As filed with the Securities and Exchange Commission on June 3, 2024.
Registration No. 333-275434
UNITED STATES
SECURITIES AND EXCHANGE COMMISSION
Washington, D.C. 20549
_________________
POST-EFFECTIVE AMENDMENT NO. 1
TO
FORM S-1
REGISTRATION STATEMENT
UNDER
THE SECURITIES ACT OF 1933
_________________
SURF AIR MOBILITY INC.
(Exact name of Registrant as specified in its charter)
_________________
| | | | |
Delaware | | 4522 | | 36-5025592 |
(State or other jurisdiction of incorporation or organization) | | (Primary Standard Industrial Classification Code Number) | | (I.R.S. Employer Identification Number) |
12111 S. Crenshaw Blvd.
Hawthorne, CA 90250
(424) 332-5480
(Address, including zip code, and telephone number, including area code, of registrant’s principal executive offices)
_________________
Carl Albert
Surf Air Mobility Inc.
12111 S. Crenshaw Blvd.
Hawthorne, CA 90250
(424) 332-5480
(Name, address, including zip code, and telephone number, including area code, of agent for service)
_________________
With copies to:
Thomas J. Kim
Peter W. Wardle
Gibson, Dunn & Crutcher LLP
333 South Grand Avenue
50th Floor
Los Angeles, California 90071
Telephone: (213) 229-7000
_________________
Approximate date of commencement of proposed sale to the public: Not applicable. Removal from registration of securities that were not sold pursuant to the above referenced registration statement.

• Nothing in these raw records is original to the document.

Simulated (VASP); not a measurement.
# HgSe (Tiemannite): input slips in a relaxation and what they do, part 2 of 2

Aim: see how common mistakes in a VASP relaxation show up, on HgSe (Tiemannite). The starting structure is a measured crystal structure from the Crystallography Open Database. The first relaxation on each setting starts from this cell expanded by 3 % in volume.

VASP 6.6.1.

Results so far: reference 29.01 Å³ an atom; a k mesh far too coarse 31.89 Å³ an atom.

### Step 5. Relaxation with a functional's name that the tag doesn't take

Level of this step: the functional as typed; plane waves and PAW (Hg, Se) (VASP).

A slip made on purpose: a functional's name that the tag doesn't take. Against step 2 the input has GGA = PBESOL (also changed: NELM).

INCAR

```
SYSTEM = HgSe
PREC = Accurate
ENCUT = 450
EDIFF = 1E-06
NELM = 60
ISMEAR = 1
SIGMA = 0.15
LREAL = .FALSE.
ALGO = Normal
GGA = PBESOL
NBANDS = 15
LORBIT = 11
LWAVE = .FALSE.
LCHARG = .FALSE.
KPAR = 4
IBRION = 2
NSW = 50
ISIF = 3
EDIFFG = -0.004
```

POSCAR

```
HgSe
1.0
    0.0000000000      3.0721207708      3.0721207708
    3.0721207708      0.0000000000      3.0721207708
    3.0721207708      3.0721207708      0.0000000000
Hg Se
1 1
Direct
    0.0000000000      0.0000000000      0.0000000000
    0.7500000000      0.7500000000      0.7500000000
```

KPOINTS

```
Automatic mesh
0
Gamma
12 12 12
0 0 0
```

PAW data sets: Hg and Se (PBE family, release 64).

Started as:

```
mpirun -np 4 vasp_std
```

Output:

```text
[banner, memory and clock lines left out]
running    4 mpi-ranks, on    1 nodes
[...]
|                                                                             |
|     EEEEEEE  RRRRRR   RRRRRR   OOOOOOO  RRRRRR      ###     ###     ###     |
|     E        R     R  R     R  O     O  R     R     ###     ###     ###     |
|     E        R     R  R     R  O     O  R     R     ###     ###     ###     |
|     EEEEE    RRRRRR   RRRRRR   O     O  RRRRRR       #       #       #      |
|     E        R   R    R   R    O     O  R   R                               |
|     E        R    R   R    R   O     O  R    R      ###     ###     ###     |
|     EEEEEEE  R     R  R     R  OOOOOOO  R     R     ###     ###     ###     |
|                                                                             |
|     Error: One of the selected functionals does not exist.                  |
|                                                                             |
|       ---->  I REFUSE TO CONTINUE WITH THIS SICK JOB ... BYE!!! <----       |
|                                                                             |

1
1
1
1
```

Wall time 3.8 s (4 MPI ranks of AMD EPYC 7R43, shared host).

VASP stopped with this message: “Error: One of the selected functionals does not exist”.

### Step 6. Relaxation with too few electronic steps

If any of the securities being registered on this form are to be offered on a delayed or continuous basis pursuant to Rule 415 under the Securities Act of 1933, check the following box. ☐
If the securities being registered on this Form are being offered in connection with the formation of a holding company and there is compliance with General Instruction G, check the following box. ☐
If this form is filed to register additional securities for an offering pursuant to Rule 462(b) under the Securities Act, check the following box and list the Securities Act registration statement number of the earlier effective registration statement for the same offering. ☐
If this form is a post-effective amendment filed pursuant to Rule 462(c) under the Securities Act, check the following box and list the Securities Act registration statement number of the earlier effective registration statement for the same offering. ☐
If this form is a post-effective amendment filed pursuant to Rule 462(d) under the Securities Act, check the following box and list the Securities Act registration statement number of the earlier effective registration statement for the same offering. ☐
Indicate by check mark whether the registrant is a large accelerated filer, an accelerated filer, a non-accelerated filer, a smaller reporting company or an emerging growth company. See the definitions of “large accelerated filer”, “accelerated filer”, “smaller reporting company” and “emerging growth company” in Rule 12b-2 of the Exchange Act.
| | | | | | |
Large accelerated filer | | ☐ | | Accelerated filer | | ☐ |
Non-accelerated filer | | ☒ | | Smaller reporting company | | ☒ |
| | | | Emerging growth company | | ☒ |
If an emerging growth company, indicate by check mark if the registrant has elected not to use the extended transition period for complying with any new or revised financial accounting standards provided pursuant to Section 7(a)(2)(B) of the Securities Act. ☐
If applicable, place an X in the box to designate the appropriate rule provision relied upon in conducting this transaction:
Exchange Act Rule 13e-4(i) (Cross-Border Issuer Tender Offer) ☐
Exchange Act Rule 14d-1(d) (Cross-Border Third-Party Tender Offer) ☐
The Registrant hereby amends this Registration Statement on such date or dates as may be necessary to delay its effective date until the Registrant shall file a further amendment which specifically states that this Registration Statement shall thereafter become effective in accordance with Section 8(a) of the Securities Act of 1933, as amended, or until the Registration Statement shall become effective on such date as the Securities and Exchange Commission, acting pursuant to said Section 8(a), may determine.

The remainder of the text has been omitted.